Mining the Strava Data

Moved to here. Have a nice day 😁


7 thoughts on “Mining the Strava Data

  1. Nice article, though way above my mathematical knowledge.
    I’m trying to detect cheating myself at
    The problem I’ve found is that outside the United States, altitude data tends to be much less accurate, so trying to detect abnormal speeds based on anything but significant altitude changes tends to be problematic.
    It’s also difficult because the Strava API’s don’t let you see all of a riders activity data – just a segment at a time.
    Good luck with your analysis if you keep it up.


  2. Thanks Martin.

    Your KOMDefender website looks really cool. It’s a shame about the full activity streams not being available. (I’m surprised they don’t make this clearer in the docs here

    Incidentally the noisy altitude data is annoying but it should be possible to mitigate the issue significantly with a bit of effort. You may well be employing such techniques already but if not and you have the time/motivation I would suggest using variance reduction techniques to combine the estimates of altitude at a given distance along a segment from many/all segment efforts for that segment (e.g., in simplest case, just simple average or maybe median, interpolated). That could be a one-off (or at least infrequent) calculation that you would do for each segment and then you would discard the altitude data for a given segment effort and just use the private altitude series that you have calculated. Alternatively Google Elevation API may do the trick.

    Anyway, thanks again and good luck.

  3. Nice work Oliver. Know that view well also :). Beautiful Wiclow mountains. Been playing around with the Strava api myself as a project to learn web dev. I decided to tackle integrating weather info with segment leader-boards as I’m convinced all my KOM’s were stolen by massive tailwinds. Only joking :), but weather does have a huge effect on leader-board times. Thank you for posting the piece on power calculations as It gave me plenty of fuel for thought. I think I’ll code this into my app, also factoring in the wind which I’m also capturing.
    I’ve added a link to a segment I’m sure you’ve ridden many times showing integrated weather info.

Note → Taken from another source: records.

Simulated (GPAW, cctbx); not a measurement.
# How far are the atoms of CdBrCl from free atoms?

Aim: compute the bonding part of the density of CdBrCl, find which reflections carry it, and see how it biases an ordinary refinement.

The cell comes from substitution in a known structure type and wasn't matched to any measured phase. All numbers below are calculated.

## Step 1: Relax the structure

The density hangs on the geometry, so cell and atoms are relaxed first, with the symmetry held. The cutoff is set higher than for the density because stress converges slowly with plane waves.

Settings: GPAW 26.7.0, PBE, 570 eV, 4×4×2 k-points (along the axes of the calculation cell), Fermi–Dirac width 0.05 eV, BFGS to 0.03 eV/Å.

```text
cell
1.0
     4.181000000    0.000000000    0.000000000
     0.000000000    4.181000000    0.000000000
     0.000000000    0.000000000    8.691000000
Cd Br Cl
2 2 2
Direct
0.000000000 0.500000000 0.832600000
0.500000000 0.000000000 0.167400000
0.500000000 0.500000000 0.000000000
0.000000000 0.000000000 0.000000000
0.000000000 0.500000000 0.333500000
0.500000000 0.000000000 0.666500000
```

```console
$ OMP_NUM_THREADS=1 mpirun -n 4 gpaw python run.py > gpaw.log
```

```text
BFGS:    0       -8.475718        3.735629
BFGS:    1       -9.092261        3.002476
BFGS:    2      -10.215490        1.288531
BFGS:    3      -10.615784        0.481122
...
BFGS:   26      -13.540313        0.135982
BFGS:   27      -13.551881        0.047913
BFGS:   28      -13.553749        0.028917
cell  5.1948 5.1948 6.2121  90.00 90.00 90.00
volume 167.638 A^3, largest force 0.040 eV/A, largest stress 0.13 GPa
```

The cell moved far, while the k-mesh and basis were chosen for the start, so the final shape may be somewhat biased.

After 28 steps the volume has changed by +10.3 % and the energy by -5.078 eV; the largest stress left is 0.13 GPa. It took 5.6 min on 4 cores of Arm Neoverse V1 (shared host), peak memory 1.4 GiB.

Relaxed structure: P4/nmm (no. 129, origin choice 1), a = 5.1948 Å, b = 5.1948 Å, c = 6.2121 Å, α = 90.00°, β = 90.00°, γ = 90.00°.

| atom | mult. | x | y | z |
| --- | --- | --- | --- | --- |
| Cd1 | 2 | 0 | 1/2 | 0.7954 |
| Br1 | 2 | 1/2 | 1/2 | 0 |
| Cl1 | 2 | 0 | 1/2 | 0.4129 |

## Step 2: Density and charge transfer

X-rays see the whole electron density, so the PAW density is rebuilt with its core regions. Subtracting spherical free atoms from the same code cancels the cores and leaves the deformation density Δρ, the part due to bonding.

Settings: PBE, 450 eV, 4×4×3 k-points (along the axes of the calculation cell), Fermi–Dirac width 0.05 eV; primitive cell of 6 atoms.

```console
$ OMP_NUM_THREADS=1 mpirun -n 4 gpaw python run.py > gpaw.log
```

  4. Thanks Padraig, I’m glad you found my words interesting. I do indeed know that segment.

    Yes, the weather has a huge effect on times. So much so that I expect the top KOM times were generally executed under very favourable conditions. Fortunately, one of the bonuses of being an average (at best) cyclist like myself is that those impressive times are too far away for me to worry about!

    Anyway good luck with your own investigations of Strava’s API. There’s a wealth of data there.

  5. Hi Oliver, while searching for ways to plot strava elevation data I came across this analysis. As a keen cyclist, I was particularly intrigued by the flatness of Alpe d’Huez and agree that looking at the time element could explain a lot of that flatness. While Alpe is often as final climb for a cyclosportive (notably the annual ~170km Marmotte), it’s easy access means there are also many riders who climb the Alpe just to cross it off their bucket list of famous climbs, so their ride is only 21km long. And since 2 peculiarities of Alpe are a) the steepest grades are at the base of the climb instead of the top; b) it has southern exposure, this means your average bucket-lister riding in the morning will likely ride those steep grades a lot faster than your average long-distance rider who would be hitting those grades in the heat of the afternoon.

    So the additional features to analyze could be distance cycled prior to climb, total ride distance, and especially temperature at start of climb.

    Also, I wonder if avg cadence might be a better overall predictor of grade than speed?

    1. Hi Sarah, thanks for such a thoughtful comment. You clearly know far, far more about cycling than I. Each of your points is dead right as far as I can see.

      One detail I should have mentioned in the post was that I removed segment efforts that included obvious “stops”. I forget the exact logic but it was something like efforts that included 10 seconds of stationary position were discarded. So that would also have created a bit of a selection bias. Since you mention the Marmotte, it occurs to me that it should be possible to label each effort according to whether or not it was the end of a Marmotte or not. (Even just from the date.) It might be interesting to compare Marmotte vs. non-Marmotte results.

      Working off cadence data would be awesome but unfortunately was unavailable at least at the time I wrote this. I’d imagine that has changed.

      Anyway, thanks again and best wishes.